October 21, 2010

  • Hard

    Looking back at my blog, I haven't posted nearly as many times in this relationship as I have in relationships past.  Kaylin pointed that out to me not too long ago, and it's true.  To be honest, I'm really not sure why that is.  Maybe because in the past, my friendship with Kaylin has revolved around our blogs, so now that we are together and living in the same city, I don't feel the need to update as much.  Maybe adjusting to a new environment has just left me indifferent to regularly blogging.  More honestly, maybe it's because I've felt some apprehension about blogging given how rocky [Kaylin and my] relationship has been.  [Not sure if that was correct grammar/syntax at all].  Our friendship and our dating relationship has never been front page news.  My friendship with Kaylin was pretty low key.  Even when we started video chatting, I never shared just a whole lot about our friendship with my friends.  We had only been dating offficially for 2.5 months before I left all my friends and moved here.  Not that many people back home read this blog, but I wanted to put the best foot forward when it came to blogging about our relationship. 
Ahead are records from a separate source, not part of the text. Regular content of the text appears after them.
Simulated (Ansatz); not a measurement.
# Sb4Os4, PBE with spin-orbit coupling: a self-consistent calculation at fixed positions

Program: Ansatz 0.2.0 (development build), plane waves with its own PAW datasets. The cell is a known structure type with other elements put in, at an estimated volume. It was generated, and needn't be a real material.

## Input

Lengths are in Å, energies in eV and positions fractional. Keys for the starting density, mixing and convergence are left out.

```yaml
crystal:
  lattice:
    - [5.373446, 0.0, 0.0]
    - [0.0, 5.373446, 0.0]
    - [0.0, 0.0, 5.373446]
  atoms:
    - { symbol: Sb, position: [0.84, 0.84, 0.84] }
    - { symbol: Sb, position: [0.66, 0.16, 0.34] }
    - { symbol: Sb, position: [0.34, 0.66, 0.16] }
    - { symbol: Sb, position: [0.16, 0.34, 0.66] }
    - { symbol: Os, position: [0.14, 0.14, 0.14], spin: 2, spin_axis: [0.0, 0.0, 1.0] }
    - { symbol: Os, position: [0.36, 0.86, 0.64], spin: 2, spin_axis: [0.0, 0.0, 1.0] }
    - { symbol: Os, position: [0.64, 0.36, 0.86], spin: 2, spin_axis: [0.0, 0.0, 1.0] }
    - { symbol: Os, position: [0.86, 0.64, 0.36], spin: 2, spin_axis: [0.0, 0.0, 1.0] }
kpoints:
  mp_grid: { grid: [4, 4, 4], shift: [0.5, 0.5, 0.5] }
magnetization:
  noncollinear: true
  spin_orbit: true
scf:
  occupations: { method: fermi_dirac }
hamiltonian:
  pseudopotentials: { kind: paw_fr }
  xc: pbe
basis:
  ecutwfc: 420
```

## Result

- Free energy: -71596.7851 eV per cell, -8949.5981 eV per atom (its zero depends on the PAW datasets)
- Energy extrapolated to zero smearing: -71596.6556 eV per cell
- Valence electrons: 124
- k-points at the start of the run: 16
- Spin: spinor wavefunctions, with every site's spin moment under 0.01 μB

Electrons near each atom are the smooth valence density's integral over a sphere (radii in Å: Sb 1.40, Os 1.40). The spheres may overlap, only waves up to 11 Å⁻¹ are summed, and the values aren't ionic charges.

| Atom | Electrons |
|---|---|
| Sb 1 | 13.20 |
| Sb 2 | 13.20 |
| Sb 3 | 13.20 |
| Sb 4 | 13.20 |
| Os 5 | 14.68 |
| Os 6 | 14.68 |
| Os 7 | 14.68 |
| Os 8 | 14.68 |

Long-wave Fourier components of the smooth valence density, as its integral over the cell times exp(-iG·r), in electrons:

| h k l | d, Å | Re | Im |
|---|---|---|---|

    But, as with most things, I want to face that apprehension head on, so here am I.  I'm not perfect.  My relationship isn't perfect.  The way I communicate isn't perfect, and I need God's help.

    ...

    Monday night was the toughest night Kaylin and I have had to date.  We both went to a small group Bible study that night, and we went back to the house down the street that she's been staying at from time to time.  The house is closer to her work, to church, and she has friends still renting there, so it's a convenient place to go when she gets off work late or wants to hang out.  Anyway, we got to talking, the conversation went south, and through tears she said, "I don't know if I can do this any more."  [perhaps I'll add more later, abridged version for sure]

    Today, I met her again to just to talk about a few things, and our conversation went better.  I told her that "breaking up" was the last thing on my mind; she told me that it was a real possibility for her.  That's hard for me to hear, and a large part of me doesn't even want to think about it, but it's real.  I'm not sure exactly what to do at this point other than to keep putting God first, try to communicate and love better, and praying He would reconcile our relationship. 

    I feel like I'm fighting an uphill battle.  I've been very aware of spiritual warfare lately, though I've only fared so-so.  Not only that, but most of Kaylin's friends have asked her why we are still together or have told her to break up with me.  She told me that even the young adult minister here advised her in that direction...  I'm not even sure what to say to that.  Prayer and Hope are my biggest two friends right now, and we are getting closer and closer every day.

    ...

    I'm not trying to make any kind of case here.  I'm not here to whine or complain.  I'm just here as a lesser man telling it like it is. 

    If you're reading this, just pray for us.  I'm confident God can and will work in all of this for His glory, but I'd really, really prefer it if Kaylin and I were together bringing that glory about.